I have tried re-ordering the table to have the latest years as the first entries in the data with no effect.
I thought that maybe it was happening because I used a view to filter my data, but the filter is not reordering the items with the older ones first (so that shouldn't impact how it is displayed).
I do not want to filter out data since I use transparency to display all points. Here is some sample code that displays the same problem:
function drawVisualization() {
var data = new google.visualization.DataTable();
data.addColumn('number', 'Latitude');
data.addColumn('number', 'Longitude');
data.addColumn('number', 'Color');
data.addColumn('number', 'Output (MW)');
data.addRows([
[35, 135, 2, 334],
[35, 135, 1, 100],
[35.1, 135.1, 1, 100],
[35.1, 135, 1, 100],
[35, 135.1, 1, 100],
[34.9, 134.9, 1, 100],
[34.9, 135, 1, 100],
[35, 135.1, 1, 100],
]);
var geochart = new google.visualization.GeoChart(
document.getElementById('visualization'));
geochart.draw(data, {
colorAxis: {
'minValue': 1,
'maxValue': 2,
'values': [1, 2],
'colors': ['black','red'],
},
'markerOpacity': 0.5,
'region': 'JP'
});
}
I can change the values in column 2 or 3 (0-indexed), or I can change the order of the entries in to the data table, but I keep getting the same result. I have a feeling it always sticks bigger sized values in the back so you can still see the little values, but I'm wondering if there is any authoritative reference on it, or any way to get around it.
This is what it looks like no matter what I do:
What I want it to look like is as follows (manipulated the SVG manually to adjust the Z-order):
I played around with it for a bit, and I think you're right: it's automatically z-indexing the markers in size-order. If I read your intent correctly, you are looking to show some subset of years, and you want the markers to be z-indexed by years. I think you can accomplish that with some custom filtering: sort your data by location and year, then for every location, filter out every year with a smaller size than any of the newer years. Something like this should work:
// order by location and year (descending)

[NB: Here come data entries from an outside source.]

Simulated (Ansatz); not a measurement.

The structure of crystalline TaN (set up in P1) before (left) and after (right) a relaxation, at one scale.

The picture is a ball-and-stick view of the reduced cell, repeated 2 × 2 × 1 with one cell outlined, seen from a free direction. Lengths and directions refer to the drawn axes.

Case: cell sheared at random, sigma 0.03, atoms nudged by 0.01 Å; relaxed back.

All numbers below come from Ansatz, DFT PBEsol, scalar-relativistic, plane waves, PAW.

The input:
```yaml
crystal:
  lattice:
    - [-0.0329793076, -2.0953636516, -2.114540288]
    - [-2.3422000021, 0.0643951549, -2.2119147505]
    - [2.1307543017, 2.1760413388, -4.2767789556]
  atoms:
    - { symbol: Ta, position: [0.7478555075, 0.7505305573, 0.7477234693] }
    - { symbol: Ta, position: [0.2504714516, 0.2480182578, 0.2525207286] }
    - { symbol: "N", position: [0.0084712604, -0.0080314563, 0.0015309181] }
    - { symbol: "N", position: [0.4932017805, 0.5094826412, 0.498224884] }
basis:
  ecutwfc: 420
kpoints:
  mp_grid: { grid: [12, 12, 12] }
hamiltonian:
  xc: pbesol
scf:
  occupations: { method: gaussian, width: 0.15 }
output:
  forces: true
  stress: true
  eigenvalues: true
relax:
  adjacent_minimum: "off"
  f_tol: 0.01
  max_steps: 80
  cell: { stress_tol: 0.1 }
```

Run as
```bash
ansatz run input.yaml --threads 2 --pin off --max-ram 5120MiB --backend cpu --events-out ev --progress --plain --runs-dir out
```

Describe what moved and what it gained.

var rows = data.getSortedRows([0, 1, {column: 2, desc: true}]);
// parse the rows backwards, removing all years where a location has a newer year with a larger size value
// we don't need to parse row 0, since that will always be the latest year for some location
var size, lat, long;
for (var i = rows.length - 1; i > 0; i--) {
size = data.getValue(rows[i], 3);
lat = data.getValue(rows[i], 0);
long = data.getValue(rows[i], 1);
for (var j = i - 1; j >= 0 && lat == data.getValue(rows[j], 0) && long == data.getValue(rows[i], 1); j--) {
if (size < data.getValue(rows[j], 3)) {
rows.splice(i, 1);
break;
}
}
}
var view = new google.visualization.DataView(data);
view.setRows(rows);
Here's a working example based on your code: http://jsfiddle.net/asgallant/36AmD/
You are correct that the order of the markers is determined by the size, with the larger markers drawn first so they end up below the smaller markers, which is a convenience for most applications. If you wish to hide 'later' markers based on order, you'll have to do that another way, perhaps by hiding the rows of data.
Is there a reason it makes sense to hide data if it covers 'earlier' data? Perhaps an option could be added to disable this automatic reordering, especially if transparent colors are used to allow you to see through.
Try this, helped me in a project:
setTimeout(function () {
$('.google-visualization-table').css("z-index", "1");
}, 500);